Take inventory of how you are showing up in your romantic relationship. What are the needs you’re seeking from your partner that are actually what you’re seeking from yourself? Once you become aware of those needs, use your discernment and ask yourself:  who has this need? Is it my inner child? Is this stemming from past wounding? Is this need one of my evolved woman who is seeking that need from a place of self-respect and worth? Dig deep and really peel back the layers of what you are seeking through your relationship, and how it impacts or possibly stems from your relationship to yourself.

For example, maybe you and your boyfriend fight frequently because you need him to be more vocal about how he loves you no matter your size, but he does and has said it before and doesn’t understand why he needs to keep repeating it over and over again. It’s likely this need for reassurance and love stems from your parental wound around your mother’s love being conditional on your weight. This is a need that your inner child is seeking to be met, and in reality, it’s one that you need to fulfill, not your boyfriend.
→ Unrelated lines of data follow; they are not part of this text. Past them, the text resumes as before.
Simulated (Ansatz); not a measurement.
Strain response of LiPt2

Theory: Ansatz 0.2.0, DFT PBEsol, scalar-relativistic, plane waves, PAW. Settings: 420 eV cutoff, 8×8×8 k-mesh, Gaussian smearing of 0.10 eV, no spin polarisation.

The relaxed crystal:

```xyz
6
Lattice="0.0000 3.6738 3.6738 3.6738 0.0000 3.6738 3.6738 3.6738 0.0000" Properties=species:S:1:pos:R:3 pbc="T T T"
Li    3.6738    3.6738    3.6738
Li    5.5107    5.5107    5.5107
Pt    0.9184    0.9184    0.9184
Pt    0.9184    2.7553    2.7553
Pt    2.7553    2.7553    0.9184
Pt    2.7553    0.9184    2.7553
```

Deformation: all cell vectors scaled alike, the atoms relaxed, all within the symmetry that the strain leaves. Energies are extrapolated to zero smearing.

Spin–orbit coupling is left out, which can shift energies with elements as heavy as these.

You first need to be the very thing that you are seeking. Regardless of where a need is coming from, reflect on how you can be more of what you seek. How can you cultivate the very feeling you desire from within?

If you are desperately seeking love in your relationship, how can you first be love? Ask yourself: What am I doing to cultivate the feeling that I want in my relationship? If you want more verbal affection, what would that look like for you to give it to yourself? This is why your relationship to yourself is so important – you have the power to fulfill your own needs. You don’t need to look outside of yourself to feel a certain way.

When it comes to the struggle with food and body, we tend to always look outside of ourselves to “fix it.” Whether it’s a trendy fad diet, weight loss supplements, or seeking affection, support, and reassurance from a loved one, we turn anywhere but inward. However the reality is that your relationship with yourself is the most important one of all. It’s what fuels your beliefs and therefore your behaviors, like binge eating and hating your body. It’s also the foundation for any type of true, sustainable transformation. It’s not going to be the perfect diet that makes you stop binge eating every night, it’s going to be loving yourself so much that you want to overcome the fight with food because you just want to feel good and be happy. Period. And you can. It all starts with you.

We can only receive love from others to the degree that we can love ourselves.